Decision forests options - 5.2 English - 68552

AOCL API Guide (68552)

Document ID
68552
Release Date
2025-12-29
Version
5.2 English

The available Python options are detailed in the aoclda.decision_tree.decision_tree() and aoclda.decision_forest.decision_forest() class constructors.

The following options can be set using da_options_set_?:

Table 4.16 Table of Options for Decision Forests.#

Option name

Type

Default

Description

Constraints

category split strategy

string

\(s=\) ordered

How to split categorical features: split one category from all other or consider them ordered.
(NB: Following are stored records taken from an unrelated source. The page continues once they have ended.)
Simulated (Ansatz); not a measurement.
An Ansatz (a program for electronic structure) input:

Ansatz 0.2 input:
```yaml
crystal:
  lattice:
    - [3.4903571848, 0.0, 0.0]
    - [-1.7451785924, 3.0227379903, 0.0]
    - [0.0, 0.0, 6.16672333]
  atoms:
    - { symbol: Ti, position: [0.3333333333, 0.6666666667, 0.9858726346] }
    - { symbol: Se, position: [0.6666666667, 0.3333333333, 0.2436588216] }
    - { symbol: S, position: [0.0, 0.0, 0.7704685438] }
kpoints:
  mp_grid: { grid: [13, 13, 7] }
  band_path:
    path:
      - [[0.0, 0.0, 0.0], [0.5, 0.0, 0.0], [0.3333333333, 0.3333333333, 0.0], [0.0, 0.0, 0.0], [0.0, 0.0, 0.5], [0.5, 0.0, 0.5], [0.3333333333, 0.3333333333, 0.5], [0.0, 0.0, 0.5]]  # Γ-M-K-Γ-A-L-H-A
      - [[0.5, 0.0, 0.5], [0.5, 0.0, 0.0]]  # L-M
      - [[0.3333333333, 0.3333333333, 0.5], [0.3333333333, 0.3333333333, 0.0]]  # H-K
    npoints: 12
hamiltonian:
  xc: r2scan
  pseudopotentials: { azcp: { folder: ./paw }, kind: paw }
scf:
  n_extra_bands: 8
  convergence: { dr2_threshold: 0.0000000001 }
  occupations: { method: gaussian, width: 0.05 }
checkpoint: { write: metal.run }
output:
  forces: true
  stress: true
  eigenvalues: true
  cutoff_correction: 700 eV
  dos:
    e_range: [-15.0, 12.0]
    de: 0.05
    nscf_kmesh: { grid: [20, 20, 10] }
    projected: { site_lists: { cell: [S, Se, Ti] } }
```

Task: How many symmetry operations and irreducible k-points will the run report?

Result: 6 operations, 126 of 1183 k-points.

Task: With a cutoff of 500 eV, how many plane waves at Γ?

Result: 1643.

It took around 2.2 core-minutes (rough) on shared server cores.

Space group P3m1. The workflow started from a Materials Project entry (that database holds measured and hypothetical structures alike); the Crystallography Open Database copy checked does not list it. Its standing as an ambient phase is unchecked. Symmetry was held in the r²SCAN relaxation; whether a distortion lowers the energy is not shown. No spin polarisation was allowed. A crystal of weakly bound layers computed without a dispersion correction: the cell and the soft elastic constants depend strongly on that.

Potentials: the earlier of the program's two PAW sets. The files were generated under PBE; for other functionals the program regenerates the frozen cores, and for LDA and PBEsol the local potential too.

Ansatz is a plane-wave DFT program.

\(s=\) one-vs-all, or ordered.

maximum bins

integer

\(i=256\)

Maximum number of bins in histograms.

\(2 \le i \le 65535\)

histogram

string

\(s=\) no

Choose whether to use histograms constructed from the data matrix X.

\(s=\) no, or yes.

feature threshold

real

\(r=1e-05\)

Minimum difference in feature value required for splitting.

\(0 \le r\)

storage order

string

\(s=\) column-major

Whether data is supplied and returned in row- or column-major order.

\(s=\) c, column-major, f, fortran, or row-major.

check data

string

\(s=\) no

Check input data for NaNs prior to performing computation.

\(s=\) no, or yes.

minimum split score

real

\(r=1e-05\)

Minimum score needed for a node to be considered for splitting.

\(0 \le r \le 1\)

maximum features

integer

\(i=0\)

Set the number of features to consider when ‘features selection’ is set to ‘custom’. 0 means take all the features.

\(0 \le i\)

number of trees

integer

\(i=100\)

Set the number of trees to compute.

\(1 \le i\)

seed

integer

\(i=-1\)

Set random seed for the random number generator. If the value is -1, a random seed is automatically generated. In this case the resulting classification will create non-reproducible results.

\(-1 \le i\)

node minimum samples

integer

\(i=2\)

Minimum number of samples to consider a node for splitting.

\(1 \le i\)

maximum depth

integer

\(i=29\)

Set the maximum depth of trees.

\(0 \le i \le 29\)

scoring function

string

\(s=\) gini

Select scoring function to use.

\(s=\) cross-entropy, entropy, gini, misclass, misclassification, or misclassification-error.

minimum impurity decrease

real

\(r=0\)

Minimum score improvement needed to consider a split from the parent node.

\(0 \le r\)

block size

integer

\(i=256\)

Set the size of the blocks for parallel computations.

\(1 \le i \le 2147483647\)

features selection

string

\(s=\) sqrt

Select how many features to use for each split. ‘custom’ reads the ‘maximum features’ option, proportion reads the ‘proportion features’ option. ‘all’, ‘sqrt’ and ‘log2’ select respectively all, the square root or the base-2 logarithm of the total number of features.

\(s=\) all, custom, log2, proportion, or sqrt.

bootstrap

string

\(s=\) yes

Select whether to bootstrap the samples in the trees.

\(s=\) no, or yes.

bootstrap samples factor

real

\(r=1\)

Proportion of samples to draw from the data set to build each tree if ‘bootstrap’ was set to ‘yes’.

\(0 < r \le 1\)

proportion features

real

\(r=0.1\)

Set the proportion of features to consider when ‘features selection’ is set to ‘proportion’.

\(0 < r \le 1\)